JOHANNESBURG (Reuters) - MTN Group, Africa's largest telecoms provider, posted a 27 percent jump in full-year earnings on Wednesday, lifted by foreign exchange gains and strong growth in data revenue.
Johannesburg-based MTN, which has operations in nearly two dozen countries across Africa and the Middle East, said diluted headline earnings rose to 1,378 cents per share in the year to end-December, from 1,082 cents a year earlier.
Headline EPS, the main profit measure in South Africa, excludes certain one-time items.
MTN said last month its earnings would rise by 25 to 30 percent, citing foreign exchange gains of 1.1 billion rand. The rand currency lost around 20 percent last year, hit by a sell-off in emerging market assets, and lifting overseas earnings for exporters and internationally focused companies such as MTN.
Revenue rose 12 percent, underpinned by data revenue, which climbed more than 40 percent to 20.7 billion rand. Mobile phone operators are reinventing themselves to rely less on telephone calls and pushing customers to use more data.
Growth in outgoing voice revenue was slower, at 12 percent.
Customers rose to 207.8 million, up nearly 10 percent.
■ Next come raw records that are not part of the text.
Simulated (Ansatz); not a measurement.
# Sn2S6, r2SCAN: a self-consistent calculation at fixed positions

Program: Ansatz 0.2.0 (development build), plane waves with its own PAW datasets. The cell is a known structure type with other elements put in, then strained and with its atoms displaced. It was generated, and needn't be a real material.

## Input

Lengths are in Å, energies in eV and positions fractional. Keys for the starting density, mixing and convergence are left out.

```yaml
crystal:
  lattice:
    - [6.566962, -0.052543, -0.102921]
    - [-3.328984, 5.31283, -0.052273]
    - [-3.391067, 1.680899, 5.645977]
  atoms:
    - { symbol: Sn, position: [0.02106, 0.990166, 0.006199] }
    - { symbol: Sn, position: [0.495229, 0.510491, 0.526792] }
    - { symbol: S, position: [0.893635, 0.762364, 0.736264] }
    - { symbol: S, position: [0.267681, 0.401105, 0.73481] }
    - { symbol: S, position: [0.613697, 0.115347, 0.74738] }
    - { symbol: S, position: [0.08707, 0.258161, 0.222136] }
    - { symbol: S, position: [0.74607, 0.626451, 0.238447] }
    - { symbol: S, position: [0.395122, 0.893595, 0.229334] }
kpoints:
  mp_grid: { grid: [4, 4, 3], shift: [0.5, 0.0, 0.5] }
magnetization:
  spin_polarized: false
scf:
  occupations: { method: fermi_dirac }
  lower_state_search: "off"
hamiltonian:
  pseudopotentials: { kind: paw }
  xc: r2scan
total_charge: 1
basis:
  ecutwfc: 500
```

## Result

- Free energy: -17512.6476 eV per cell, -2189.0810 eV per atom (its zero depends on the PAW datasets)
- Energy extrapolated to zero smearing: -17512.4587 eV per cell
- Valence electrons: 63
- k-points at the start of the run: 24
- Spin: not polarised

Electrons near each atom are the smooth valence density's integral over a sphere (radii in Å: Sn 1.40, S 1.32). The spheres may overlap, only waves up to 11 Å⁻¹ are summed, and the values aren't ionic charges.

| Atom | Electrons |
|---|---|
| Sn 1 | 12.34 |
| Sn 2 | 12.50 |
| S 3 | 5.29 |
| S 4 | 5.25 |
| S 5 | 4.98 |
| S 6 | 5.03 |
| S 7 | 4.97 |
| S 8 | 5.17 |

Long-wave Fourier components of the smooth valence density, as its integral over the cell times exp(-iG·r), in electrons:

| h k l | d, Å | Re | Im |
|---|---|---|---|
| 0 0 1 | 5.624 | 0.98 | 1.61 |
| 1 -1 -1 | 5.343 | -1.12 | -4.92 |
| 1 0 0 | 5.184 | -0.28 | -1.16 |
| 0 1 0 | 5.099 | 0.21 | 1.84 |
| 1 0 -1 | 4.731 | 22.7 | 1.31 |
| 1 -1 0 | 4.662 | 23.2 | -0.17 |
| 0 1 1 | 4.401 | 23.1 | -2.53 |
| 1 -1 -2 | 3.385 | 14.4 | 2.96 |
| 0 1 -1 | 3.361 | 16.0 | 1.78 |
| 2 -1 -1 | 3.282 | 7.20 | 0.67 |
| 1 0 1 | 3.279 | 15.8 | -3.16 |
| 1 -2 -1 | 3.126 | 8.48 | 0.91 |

MTN is challenging a South African regulatory decision to reduce the rates it charges competitors to carry calls on its network, arguing smaller operators stand to gain from the decision despite spending much less on upgrading their own networks.
It spent more than 30 billion rand on capital expenditure, up nearly 5 percent.
The company's shares are down more than 8 percent so far this year, compared with 3.8 percent rise by the Top-40 index.